New Haven, Conn. — Eight graduate students in the humanities have won Whiting Fellowships, considered among the most prestigious student honors in the United States.

Funded by the Mrs. Giles Whiting Foundation, these fellowships are given to a small number of students at seven universities that have outstanding graduate programs in the humanities. At Yale, a faculty committee appointed by Dean Jon Butler selects the very best students from among those who have been nominated by their departments to be Whiting Fellows.

This year's Whiting Fellows are Mattia Acetoso (Italian language and literature), Eric Bianchi (music), Haydon Cherry (history), David Currell (English language and literature), Dan Gustafson (English language and literature), David Huyssen (history), Sebastian Lecourt (English language and literature) and Richard Suchenski (history of art, film studies).

The winners were honored at a dinner hosted by the dean in October and will meet several times during the spring semester to explore intellectual and professional issues that go beyond their dissertation topics. Robert Nelson, director of graduate studies in Renaissance studies and medieval studies, is serving as the coordinating faculty member.

"We will meet and get to know each other and explore common interests," says Nelson. "These will be thematic, not disciplinary — such as cultural memory, the sacred and the secular, literary and artistic genres, wealth and poverty, and performance. Next we will invite others to discuss some of these issues with us. My goal is to provide a stimulating intellectual environment for some of our finest graduate students as they move forward to the beginning of their professional careers."

The Whiting Foundation seeks to encourage students to address their role as humanists, "not merely as practitioners of specific disciplines," says Edward Barnaby, assistant dean and coordinator of the Whiting Fellowship program at Yale. "The Graduate School strongly endorses that approach.

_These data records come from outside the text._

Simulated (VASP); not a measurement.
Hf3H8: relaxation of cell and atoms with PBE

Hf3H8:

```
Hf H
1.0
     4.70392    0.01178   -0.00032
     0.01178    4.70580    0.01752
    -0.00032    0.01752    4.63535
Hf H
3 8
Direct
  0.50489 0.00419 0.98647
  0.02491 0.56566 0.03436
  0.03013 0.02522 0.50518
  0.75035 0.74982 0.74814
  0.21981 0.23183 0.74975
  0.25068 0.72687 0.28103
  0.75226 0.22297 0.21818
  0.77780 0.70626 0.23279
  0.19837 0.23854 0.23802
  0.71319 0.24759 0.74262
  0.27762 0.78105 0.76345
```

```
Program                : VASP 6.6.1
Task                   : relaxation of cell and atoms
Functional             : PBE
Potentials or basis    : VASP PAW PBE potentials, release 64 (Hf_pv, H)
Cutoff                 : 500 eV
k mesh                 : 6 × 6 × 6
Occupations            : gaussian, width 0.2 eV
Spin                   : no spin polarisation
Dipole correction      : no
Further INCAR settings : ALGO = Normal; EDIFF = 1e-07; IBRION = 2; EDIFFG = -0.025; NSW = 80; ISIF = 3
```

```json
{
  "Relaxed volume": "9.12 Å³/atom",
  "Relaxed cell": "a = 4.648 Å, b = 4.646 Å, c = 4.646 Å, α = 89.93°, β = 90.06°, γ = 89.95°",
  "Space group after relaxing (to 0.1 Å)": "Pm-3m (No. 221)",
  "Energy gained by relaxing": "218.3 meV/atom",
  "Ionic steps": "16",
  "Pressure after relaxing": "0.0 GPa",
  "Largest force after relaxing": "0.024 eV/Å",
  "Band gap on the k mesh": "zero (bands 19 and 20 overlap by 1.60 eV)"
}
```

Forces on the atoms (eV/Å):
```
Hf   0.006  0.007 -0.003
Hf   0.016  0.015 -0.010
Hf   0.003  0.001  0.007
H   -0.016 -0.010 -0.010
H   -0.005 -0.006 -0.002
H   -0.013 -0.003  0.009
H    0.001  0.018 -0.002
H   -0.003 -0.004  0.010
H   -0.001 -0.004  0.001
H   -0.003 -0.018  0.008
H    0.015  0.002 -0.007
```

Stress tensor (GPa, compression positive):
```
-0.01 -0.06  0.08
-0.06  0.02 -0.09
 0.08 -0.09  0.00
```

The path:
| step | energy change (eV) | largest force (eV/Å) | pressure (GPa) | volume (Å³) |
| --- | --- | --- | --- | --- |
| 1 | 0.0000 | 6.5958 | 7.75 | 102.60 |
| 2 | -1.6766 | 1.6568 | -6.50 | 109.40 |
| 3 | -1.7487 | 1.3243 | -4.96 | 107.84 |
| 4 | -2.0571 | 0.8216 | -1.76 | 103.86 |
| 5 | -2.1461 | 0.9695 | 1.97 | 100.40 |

"It is often noted that students in the humanities are vulnerable to feeling isolated because of the solitary nature of their research," he notes. "The Whiting Foundation's program counters this tendency and provides a rare and invigorating opportunity for students to reflect on and articulate what has shaped their own intellectual direction as humanists. Further, they are invited to consider as a group the professional responsibilities and challenges that humanists share, regardless of the specific disciplines in which they operate."